Bridgewater founder Ray Dalio.Brendan McDermid/File Photo/Reuters

  • Three market experts have cited concern that growing US debt will send interest rates up.

  • Ray Dalio and Bill Gross both pointed out a supply-demand imbalance that will keep fueling borrowing costs.

  • US debt supply will only grow, as a recession would expand the federal deficit, Jeffrey Gundlach added.

US debt is ballooning, and leading market experts are raising red flags with more red ink on the way and a potential recession looming.

The warnings come as federal deficits have exploded in recent years, sharply elevating the trajectory of US debt. The Treasury Department has already auctioned $1 trillion in bonds just within this quarter. Meanwhile, borrowing costs have soared in the last year and a half as the Federal Reserve embarked on an aggressive tightening campaign.
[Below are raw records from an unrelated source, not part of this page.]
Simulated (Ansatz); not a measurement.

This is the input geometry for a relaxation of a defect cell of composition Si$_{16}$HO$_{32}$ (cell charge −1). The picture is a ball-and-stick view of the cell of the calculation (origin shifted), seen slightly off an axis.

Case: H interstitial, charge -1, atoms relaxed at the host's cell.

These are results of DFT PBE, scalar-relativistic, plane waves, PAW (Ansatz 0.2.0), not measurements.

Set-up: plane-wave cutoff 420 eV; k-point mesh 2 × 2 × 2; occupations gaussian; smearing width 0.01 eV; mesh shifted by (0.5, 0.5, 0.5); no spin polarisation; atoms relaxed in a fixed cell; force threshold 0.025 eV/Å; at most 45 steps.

Over the past week, Wall Street giants Ray Dalio, Bill Gross, and Jeffrey Gundlach have weighed in:

Ray Dalio

The Bridgewater Associates founder said he won’t invest in bonds and instead touted cash as good, for now.

Speaking at the Milken Institute Asia Summit in Singapore, Dalio explained that a swelling fiscal deficit is forcing the Treasury Department to keep issuing bonds.

But the surge in supply of fresh US debt isn’t the only issue. If investors aren’t receiving a high enough real interest rate, they will sell their bonds, he warned.

“The supply-demand [imbalance] isn’t just the amount of new bonds. It’s the issue of ‘do you choose to sell the bonds?’ I personally believe that the bonds longer term are not a good investment,” Dalio said during Thursday’s event.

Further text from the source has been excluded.